According to Ehm, CERN began using open source message broker ActiveMQ as a way to transport data between the 85,000 machines and more than 2 million total endpoints at the facility in 2005.
While the team was initially looking only for a free Java messaging system, Ehm said that the open-source nature of ActiveMQ has provided unlooked-for advantages. Being able to tinker with source code for modification and repair, by itself, has already proved highly useful.
Additionally, the public-spirited nature of CERN dovetails well with that of open source.
"Any kind of outcome of CERN is public knowledge. There are no secrets at CERN, everything is public. Anything we develop is for humankind, basically," he said.
The system has to handle a wide variety of different use cases, according to Ehm. One such application runs a critical safety measure used to dissipate the enormous amounts of energy produced by the LHC's particle beams -- which could otherwise "easily destroy the facility," he noted. The 20 or 30 clients in this system each must send 2MB per second in order to function properly.
While that 60MB per second would ordinarily tax the network to its limits, Ehm said that the team was able to share the load between two machines for better reliability.
Another application -- this one a log monitor designed to collect a huge number of updates quickly -- handles 4,500 small messages per second, while routing them to a wide array of endpoints.
In total, Ehm told the audience, CERN's open-source messaging framework processes 190 million messages per day, while maintaining a 99.98% uptime figure in 2011.
The importance of that high uptime percentage cannot be overemphasized, according to Ehm.

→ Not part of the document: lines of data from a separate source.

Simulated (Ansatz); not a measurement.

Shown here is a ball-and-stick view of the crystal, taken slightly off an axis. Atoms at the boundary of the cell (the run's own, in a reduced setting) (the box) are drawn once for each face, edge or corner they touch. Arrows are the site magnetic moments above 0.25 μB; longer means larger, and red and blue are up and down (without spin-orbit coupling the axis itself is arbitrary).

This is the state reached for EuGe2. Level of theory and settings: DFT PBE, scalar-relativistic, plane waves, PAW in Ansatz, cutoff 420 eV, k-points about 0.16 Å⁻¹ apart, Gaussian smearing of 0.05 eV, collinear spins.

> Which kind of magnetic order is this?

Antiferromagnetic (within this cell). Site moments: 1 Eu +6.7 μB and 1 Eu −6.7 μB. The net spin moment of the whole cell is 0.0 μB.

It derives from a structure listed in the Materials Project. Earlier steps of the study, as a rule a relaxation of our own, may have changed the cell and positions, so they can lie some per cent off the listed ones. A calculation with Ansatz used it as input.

"If there is no [Java messaging system] there is no particle physics," he said. Given that the JMS controls a magnetic array so powerful that it takes a month to warm up and another to power down, the consequences of downtime can be severe.
Ehm said that his team will continue to update the middleware in place on its systems, noting that a major change -- replacing CORBA (Common Object Request Broker Architecture) with a new product, while keeping JMS where it is -- is scheduled for the end of the year.